The structure of Stock Scraper is intented to be fairly straightforward. If you clone this repository in order to run the scripts:
git clone https://github.com/Stock-Stalker/stock-scraper
You'll have access to two main sub folders:
data
and scripts
As the names suggest, data should be written to the data
folder, and scripts
should be run from the scripts
folder.
While you're welcome to write new data to the data
folder, there are a few existing files already which you can use to run the scripts.
djia_news.csv
contains scraped and labeled headlines for the top thirty companies on the Dow Jones Industrial Average index. This is a portion of the full dataset used to train the initial StockStalker algorithm, available in full on Kaggle. This file contains nearly 2500 data points.
dow.csv
contains ticker symbols and full company names of the top 30 Dow Jones Industrial Average index companies.
nasdaqlisted.csv
contains ticker symbols and full company names of the nearly 3,000 NASDAQ index companies.
nasdaq_news.csv
contains scraped and labeled headlines for the nearly 3,000 NASDAW index companies. This is the other (larger) portion of the full dataset available on Kaggle (also linked above). This file contains about 13,400 data points.
Right now, the script that we've made available to easily call is the get_data
script. All other functions are easily callable with minimal adjustments. The purpose of this service is largely for us to obtain training data, so minimal effort was put into making any of the other scraping functions flexible and callable on their own (although, it would take an extraordinarily minimal amount of work to adjust this to your need).
In order to call get_data
, first you'll want to open the scripts
folder, and take a look at the function call at the bottom of get_data.py
. Ensure that the filepath being passed into the function call is the correct file that you'd like to write. Please also check out the get_data()
function and ensure that you're reading from the .csv file that you'd like to be reading from.

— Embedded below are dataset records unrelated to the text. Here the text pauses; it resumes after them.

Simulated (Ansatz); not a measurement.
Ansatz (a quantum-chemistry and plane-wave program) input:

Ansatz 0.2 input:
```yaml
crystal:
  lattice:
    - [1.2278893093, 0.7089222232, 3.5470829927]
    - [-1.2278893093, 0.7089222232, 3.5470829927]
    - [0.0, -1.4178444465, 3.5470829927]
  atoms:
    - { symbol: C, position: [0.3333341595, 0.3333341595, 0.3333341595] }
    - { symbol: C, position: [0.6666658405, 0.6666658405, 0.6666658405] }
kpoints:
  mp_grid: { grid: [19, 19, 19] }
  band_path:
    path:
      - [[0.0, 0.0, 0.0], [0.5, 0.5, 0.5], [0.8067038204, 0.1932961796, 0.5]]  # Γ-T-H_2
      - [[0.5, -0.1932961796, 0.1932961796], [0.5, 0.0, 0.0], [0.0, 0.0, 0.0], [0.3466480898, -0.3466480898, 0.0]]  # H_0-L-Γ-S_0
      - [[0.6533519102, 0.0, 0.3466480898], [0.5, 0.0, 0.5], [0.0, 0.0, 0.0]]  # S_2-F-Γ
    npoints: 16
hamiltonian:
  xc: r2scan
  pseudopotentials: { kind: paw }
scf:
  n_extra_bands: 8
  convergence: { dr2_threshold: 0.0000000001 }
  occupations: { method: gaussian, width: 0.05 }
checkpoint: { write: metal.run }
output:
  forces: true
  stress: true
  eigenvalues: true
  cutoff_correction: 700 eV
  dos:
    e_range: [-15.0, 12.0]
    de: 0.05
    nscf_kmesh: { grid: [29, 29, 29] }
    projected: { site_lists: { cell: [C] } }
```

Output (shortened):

Once you ensure that all settings are to your liking, you can run the following from terminal:
If you aren't already in the StockScraper directory:
cd stock-scraper
Then,
python3 -m scripts.get_data
As this runs, anytime it enters its except
block, it will print a count of errors encountered in the format:
DataError: 19
The news_fetchers
utils that get_data()
is dependent on will also print a message when they encounter an except block. In this way, you're able to see output that allows you to anticipate your eventual output in a somewhat rudimentary way, and execution of the script will not stop because the functions encounter empty strings or bad inputs.
Once again, this could be easily manipulated into a slightly easier-to-configure CLI tool if you'd like.